About 5,000 people gathered at Murr Television headquarters in Naccashe on Tuesday to celebrate Gabriel Murr’s apparent election victory.
Supporters gathered to hear Interior Minister Elias Murr announce the results, with many shouting: “say it, say it, say it,” angry at the minister’s lengthy remarks.
“Why does he keep repeating the word ‘conscience’?” said one attendee, drawing laughter and boos from the crowd. The minister used the word about 20 times during his news conference, to justify the painstakingly long announcement process.
The jubilant crowd swelled in number as the evening progressed, with cars pouring in sporting with posters of the former army commander, General Michel Aoun.
Gabriel Murr made a brief appearance and was given a hero’s greeting. Seizing a loudspeaker, one enthusiastic supporter summoned the crowd to march to Bteghrin, the hometown of the Murr family, forcing the victor of the heated Metn by-election to counsel discretion.
“I beg you not to go to Bteghrin. We don’t want violence and we want our victory to be a civilized one,” he said.
Later in the evening, Gabriel Murr made another appearance.
“The elections have shown that Metn residents are not afraid, whether they have voted behind or in front of screens,” he said in reference to a controversial decision by the interior minister that voting behind screens was not compulsory. “Some people are not only interested in small services, or in having their roads paved, because this is the duty of the government anyway. People have decided to say no to the irregularities which have been prevailing for 10 years.”
He also called for his supporters to stay calm and out of trouble and away from Myrna Murr’s campaign headquarters in Amarat Shalhoub.
Former Communist Party leader George Hawi, in a total shift from his traditional stance, called for the return of the exiled Aoun and for the release from prison of former Lebanese Forces leader Samir Geagea and his adviser, Tawfiq Hindi. Hawi, who had aligned himself with the coalition backing Gabriel Murr, also addressed the crowd.
“They are making young people emigrate, but they will not emigrate,” he said. “If (politicians) are not satisfied with the situation then let them emigrate, because we have no other country to go to.”
Free Patriotic Movement (FPM) student coordinator Antoine Khoury Harb said that “since Sunday night, they (Elias Murr and candidate Myrna Murr’s electoral machine) have been trying to fabricate a victory. But people’s reaction and the way society treated the event exceeded their expectations, leaving them no other way out.”
Harb said that the by-election was an introduction to the FPM’s comeback, adding: “This is the first step in the battle for the 2005 parliamentary battle.”
In a telephone interview while on his way to Naccashe, the head of the National Liberal Party, Dory Chamoun, urged Justice Minister Samir Jisr to determine weather the responsibility for the mistaken preliminary results lay on the judges who signed the Higher Tabulation Committee’s official report, as Elias Murr hinted while announcing the results.

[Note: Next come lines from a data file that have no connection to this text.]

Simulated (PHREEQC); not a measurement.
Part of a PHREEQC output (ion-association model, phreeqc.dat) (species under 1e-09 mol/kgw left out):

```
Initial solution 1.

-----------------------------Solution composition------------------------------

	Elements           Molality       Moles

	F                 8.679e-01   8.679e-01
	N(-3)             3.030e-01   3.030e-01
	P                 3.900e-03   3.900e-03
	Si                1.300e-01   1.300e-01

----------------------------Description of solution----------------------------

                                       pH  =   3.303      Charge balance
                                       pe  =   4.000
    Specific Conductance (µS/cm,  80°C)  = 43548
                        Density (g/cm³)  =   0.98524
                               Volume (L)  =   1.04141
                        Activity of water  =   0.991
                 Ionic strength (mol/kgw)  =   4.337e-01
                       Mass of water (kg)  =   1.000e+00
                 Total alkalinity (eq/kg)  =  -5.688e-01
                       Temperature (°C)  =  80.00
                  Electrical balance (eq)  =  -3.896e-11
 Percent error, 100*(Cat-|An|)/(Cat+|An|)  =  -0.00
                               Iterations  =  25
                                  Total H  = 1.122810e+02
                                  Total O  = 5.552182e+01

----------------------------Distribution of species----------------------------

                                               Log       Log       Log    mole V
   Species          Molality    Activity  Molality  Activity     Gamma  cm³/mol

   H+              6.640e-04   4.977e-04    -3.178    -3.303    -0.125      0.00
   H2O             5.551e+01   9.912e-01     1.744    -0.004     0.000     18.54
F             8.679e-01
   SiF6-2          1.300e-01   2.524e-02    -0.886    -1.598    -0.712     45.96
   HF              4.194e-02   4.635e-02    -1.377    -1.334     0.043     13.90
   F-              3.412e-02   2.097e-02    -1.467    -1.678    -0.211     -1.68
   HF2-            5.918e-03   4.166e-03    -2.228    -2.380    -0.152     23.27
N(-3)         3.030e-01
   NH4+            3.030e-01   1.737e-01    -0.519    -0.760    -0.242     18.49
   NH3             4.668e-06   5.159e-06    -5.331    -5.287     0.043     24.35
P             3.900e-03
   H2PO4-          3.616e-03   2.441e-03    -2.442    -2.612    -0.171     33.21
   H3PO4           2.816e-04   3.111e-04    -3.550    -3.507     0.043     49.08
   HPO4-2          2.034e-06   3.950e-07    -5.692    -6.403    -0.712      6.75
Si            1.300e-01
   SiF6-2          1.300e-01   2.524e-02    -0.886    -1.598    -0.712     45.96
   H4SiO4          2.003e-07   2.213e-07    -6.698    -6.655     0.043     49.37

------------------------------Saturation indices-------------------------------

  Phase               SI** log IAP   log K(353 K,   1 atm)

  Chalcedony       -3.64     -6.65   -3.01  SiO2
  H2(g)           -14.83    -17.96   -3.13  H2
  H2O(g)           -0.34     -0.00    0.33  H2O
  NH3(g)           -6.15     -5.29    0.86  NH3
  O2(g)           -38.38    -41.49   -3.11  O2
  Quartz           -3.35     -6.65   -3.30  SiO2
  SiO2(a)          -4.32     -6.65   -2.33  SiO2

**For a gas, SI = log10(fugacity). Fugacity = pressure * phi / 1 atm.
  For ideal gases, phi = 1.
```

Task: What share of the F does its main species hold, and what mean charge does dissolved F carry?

“I call on the justice minister to inquire whether the judges violated the law, because it is unacceptable that the interior minister lay the responsibility on someone else to protect himself,” Chamoun said. Asked whether the coalition would continue to seek Elias Murr’s resignation, Chamoun said: “He has dismissed himself.”
Denouncing the minister’s evasiveness during the news conference, which did not include an official result, Chamoun said that “he was unable to give a clear result, and kept beating around the bush and speaking about his conscience.”